Is it time for transition elephant?

Celebrating elephant in midsummer:
Thurs 21st June, 7pm-late
You are invited to celebrate the longest evening in the year by getting together to enjoy a walworth bonfire, live music, local food and conversation around the question:

Is it time to set up Transition Elephant?

Transition is an independent movement made up of local communities getting ready for climate change, peak oil and other massive changes. There are dozens of transition towns in London but currently no Transition communities in the North Southwark area.

So would we like a transition elephant? And if so, what would like it to do? 

Pembroke Pocket Garden and new economics foundation have teamed up to bring local people together around this matter as part of the Festival of Transition.

Here are the details:

Thursday 21st June, 7pm – late
Pembroke Pocket Garden
(inside Pembroke House if bad weather)

Guest speaker
Stephen Reid, new economics foundation

Bring and Share supper (home grown especially welcome)

Live band:
Music for Life UK


Please extend this invite to friends that live near Elephant and Castle that may not have been invited. THANKS!

April shower power

Old greenhouse panels and gaffer tape became a new cold frame in 10 minutes

The clover sown as green manures is flowering a gorgeous deep red

The apples trees are blossoming

The rhubarb leaves are looking a bit yellow. Does this mean they need nitrogen?

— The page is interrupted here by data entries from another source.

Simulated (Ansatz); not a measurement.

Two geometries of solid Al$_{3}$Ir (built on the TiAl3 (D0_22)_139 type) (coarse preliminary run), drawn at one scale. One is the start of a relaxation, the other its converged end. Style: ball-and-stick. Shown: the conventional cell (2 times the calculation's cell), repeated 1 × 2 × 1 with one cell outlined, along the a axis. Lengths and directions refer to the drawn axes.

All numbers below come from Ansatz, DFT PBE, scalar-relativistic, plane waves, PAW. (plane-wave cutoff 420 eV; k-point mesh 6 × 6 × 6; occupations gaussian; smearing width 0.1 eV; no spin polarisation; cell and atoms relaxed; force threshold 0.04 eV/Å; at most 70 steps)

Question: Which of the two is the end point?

French bean seedlings planted out last week have not survived. Too cold? Too windy?

Raspberry and blackcurrant plants are too close together for the long term but are looking well for now

Dont know what to do with Angelica but its flourishing in the April showers

Trying to let the grass seed grow in the bare patches. Doesnt stop the foxes crapping everywhere!

There are just a few nettles around the place so we may as well try making a liquid plant feed. Just chopped and bruised nettles plus rain water in a dark place.


14th April.
Saturday morning sessions are well under way. 

Irrigation and retaining water in the containers is a big theme for us this year, especially given the hose pipe ban. We are experimenting with creating a shallow well at the bottom made with upside down plastic trays, a layer of material to soak up the water and hollow tubes so we can water straight to the bottom of the containers, nearer the plant roots.

We are also trying sunken plastic bottles with holes to get the water further down. It may mean the top forms a deceptive dry crust, but the plants should flourish.

We are stacking the boxes higher this year for a cascade of different plants.

Can you spot the gorgeous brown moth?


Another beast we disturbed today

All Change

The wind took our greenhouse and blew the unfinished bus stop-style shelter over, so some reorganisation is needed. By moving both of those big structures against the fence at the back, we suddenly have a big new space for growing boxes on the grass. Ernst & Young have kindly offered to see about donating and constructing a new and better greenhouse in the coming months.